Thanks to the closure of Ratchaparasong intersection and its surrounding businesses for almost two months, I am able to draw the focus of restaurants and pubs away from the city centre to further down the Sukhumvit area. Robin Hood we noticed on a drive by. The view from a car is distinctly different from the Skytrain. All this time, none of us knew of the place. It is literally right of the BTS station, making it technically more accessible than some of our choices down Soi 11 or on ThongLo.
I should have titled the post “pub review” since we are talking about a pub.
First order: cider. A rare luxury for me. They even had it on the draft. Ahh. Cold semi-sweet cider. Just the drink after a how sweaty day.
The good is delicious. I succumbed to the Little John’s Big Breakfast, somehow convincing myself it won’t sit as heavily in my gut as most traditional pub fares. But I kept eyeing a friend’s beef pot pie because the crust was so puffy, crispy and chewy that it took all my willpower to not reach over and help myself with a bite while her husband is doing the same on her other side.

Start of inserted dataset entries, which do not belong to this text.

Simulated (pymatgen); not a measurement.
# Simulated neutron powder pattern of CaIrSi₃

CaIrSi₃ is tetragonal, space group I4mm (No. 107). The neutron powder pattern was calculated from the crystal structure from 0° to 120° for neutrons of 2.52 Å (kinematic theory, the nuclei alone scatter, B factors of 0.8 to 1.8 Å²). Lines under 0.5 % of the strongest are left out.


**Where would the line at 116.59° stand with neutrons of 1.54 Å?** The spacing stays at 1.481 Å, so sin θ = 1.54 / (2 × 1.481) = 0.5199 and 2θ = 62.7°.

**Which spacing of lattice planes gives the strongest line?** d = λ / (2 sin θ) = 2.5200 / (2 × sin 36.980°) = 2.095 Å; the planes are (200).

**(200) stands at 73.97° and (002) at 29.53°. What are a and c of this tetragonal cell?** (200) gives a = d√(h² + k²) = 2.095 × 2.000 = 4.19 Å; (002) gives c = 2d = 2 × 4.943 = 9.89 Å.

Ambiance. The interior, at the first step, made me feel like I was back anywhere in the Western world. Hardwood furnishing, barstoods, solid tables, even a sorta-spiral staircase to boot. As any Friday evening goes, it was echoing and vibrating with the crowd’s chatter. Multiple tvs well placed throughout were playing selections of football and rugby. The crowd included mostly expats and afternwork happy hour office groups.
In conclusion: as many pubs in Bangkok go, this one did an excellent job of making itself into a genuine pub. Does it stand out compared to a couple of other group favourites? No. But it doesn’t detract either, making it another place to add to the list of acceptable pubs to go to when you just want that bangers and mash.